Page MenuHomePhabricator

Unable to generate family for wpbeta:zh with github action (ClientError: (403) Request forbidden)
Open, Needs TriagePublic

Description

Generate family file steps on github action fails with ClientError: (403) Request forbidden, e.g.

Generating family file from http://zh.wikipedia.beta.wmcloud.org/
WARNING: Http response status 403
Traceback (most recent call last):
  File "pwb.py", line 40, in <module>
    sys.exit(main())
  File "pwb.py", line 36, in main
    runpy.run_path(str(path), run_name='__main__')
  File "/opt/hostedtoolcache/Python/3.8.18/x64/lib/python3.8/runpy.py", line 265, in run_path
    return _run_module_code(code, init_globals, run_name,
  File "/opt/hostedtoolcache/Python/3.8.18/x64/lib/python3.8/runpy.py", line 97, in _run_module_code
    _run_code(code, mod_globals, init_globals,
  File "/opt/hostedtoolcache/Python/3.8.18/x64/lib/python3.8/runpy.py", line 87, in _run_code
    exec(code, run_globals)
  File "pywikibot/scripts/wrapper.py", line 557, in <module>
    main()
  File "pywikibot/scripts/wrapper.py", line 541, in main
    if not execute():
  File "pywikibot/scripts/wrapper.py", line 528, in execute
    run_python_file(filename, script_args, module)
  File "pywikibot/scripts/wrapper.py", line 154, in run_python_file
    exec(compile(source, filename, 'exec', dont_inherit=True),
  File "pywikibot/scripts/generate_family_file.py", line 335, in <module>
    main()
  File "pywikibot/scripts/generate_family_file.py", line 331, in main
    FamilyFileGenerator(*sys.argv[1:]).run()
  File "pywikibot/scripts/generate_family_file.py", line 151, in run
    w, verify = self.get_wiki()
  File "pywikibot/scripts/generate_family_file.py", line 133, in get_wiki
    w = self.Wiki(self.base_url, verify=verify)
  File "/home/runner/work/pywikibot/pywikibot/pywikibot/site_detect.py", line 48, in __init__
    check_response(r)
  File "/home/runner/work/pywikibot/pywikibot/pywikibot/site_detect.py", line 301, in check_response
    raise err_class(msg)
pywikibot.exceptions.ClientError: (403) Request forbidden -- authorization will not help
CRITICAL: Exiting due to uncaught exception ClientError: (403) Request forbidden -- authorization will not help
Error: Process completed with exit code 1.

See

Event Timeline

The blocks made for T399329: 2025-07-11 traffic overload have caught some of the Microsoft Azure network range which is affecting GitHub Actions. I guess my first question is if these tests could run from Wikimedia infrastructure rather than GitHub Actions. The fundamental challenge today is that we only have IP range based blocking setup for the Beta Cluster without any currently documented way to bypass a range block by using a request header/authentication/etc.

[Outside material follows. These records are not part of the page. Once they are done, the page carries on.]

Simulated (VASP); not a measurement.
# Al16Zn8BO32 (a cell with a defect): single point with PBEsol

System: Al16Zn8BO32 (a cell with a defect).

I guess my first question is if these tests could run from Wikimedia infrastructure rather than GitHub Actions.

We could probably use self-hosted runners on WMF infrastructure:

But I am not able to set it up I guess but I am willing to support as much as I can if this is an appropriate solution. Background: Previously we had these tests at Travis and Appveyer. Both text matrix were ported to github action due to T296371 and T368192. These tests after Jenkins CI uses a wider variance of sites, Python releases, OS and tests users (Jenkins tests is for en-wiki and IP user only) and helps to verify that the code is ready to be published as a next stable release if tests passes. There are 128 jobs running on github.

To port these tests to Jenkins looks much more difficult to me and I have no idea if and how this would be possible.

The fundamental challenge today is that we only have IP range based blocking setup for the Beta Cluster without any currently documented way to bypass a range block by using a request header/authentication/etc.

I found out that tests needs five times as much time running on beta than before or on other sites (if we were lucky that the runner's IP is not blocked) and I understand the measure. But it is cumbersome to restart the failing jobs every time in the hope of reaching an unblocked IP. Blocking IP cannot be a long-term solution and you also have to ask yourself what to to if other sites than beta are affected. So there should be any bypass mechanism for trusted CI traffic through headers or tokens or maxlagish throttling. But you know that better than I do.

I guess my first question is if these tests could run from Wikimedia infrastructure rather than GitHub Actions.

We could probably use self-hosted runners on WMF infrastructure:

That might be possible. One of the challenges would be finding folks to monitor and keep these runners working. This is probably not an impossible challenge, but t won't be trivial either.

To port these tests to Jenkins looks much more difficult to me and I have no idea if and how this would be possible.

Moving to tests run by zuul + jenkins would probably be possible, but also annoying at the current moment. The Continuous-Integration-Infrastructure (Zuul upgrade) project is working towards changing a lot of things in that CI pipeline so the work would likely turn out to need an initial implementation and then a follow up project to move from Jenkins Job Builder described tests to the ansible replacement.

Yet another option might be figuring out how to mirror the pywikibot code to gitlab.wikimedia.org and then using the self-service CI pipelines there to run your tests. We currently have both locally hosted and externally hosted gitlab-runners. We do not however have windows or macOS runners which are things I see at least a few of the pywikibot GitHub Actions using.

Blocking IP cannot be a long-term solution and you also have to ask yourself what to to if other sites than beta are affected. So there should be any bypass mechanism for trusted CI traffic through headers or tokens or maxlagish throttling. But you know that better than I do.

IP blocking is likely here to stay. We are fundamentally having the same problem as production wikis trying to block LTA type vandals. The compounding issue here is that it not just edit traffic that is causing us problems, but read traffic as well. The production wikis are having the same core problem with aggressive scraper bots (https://diff.wikimedia.org/2025/04/01/how-crawlers-impact-the-operations-of-the-wikimedia-projects/), but they are taken care of by more people and are also getting a focus project to work on adding more automated traffic management. Unfortunately I have doubts that much of that work will be applicable to the beta cluster wikis due to staffing and technology constraints.

Let's take the conversations about what we might be able to do to T399485: Find a way for pywikibot GitHub Actions to avoid IP range blocks of Microsoft Azure hosted runners. I think that task will be easier for everyone to keep track of over time.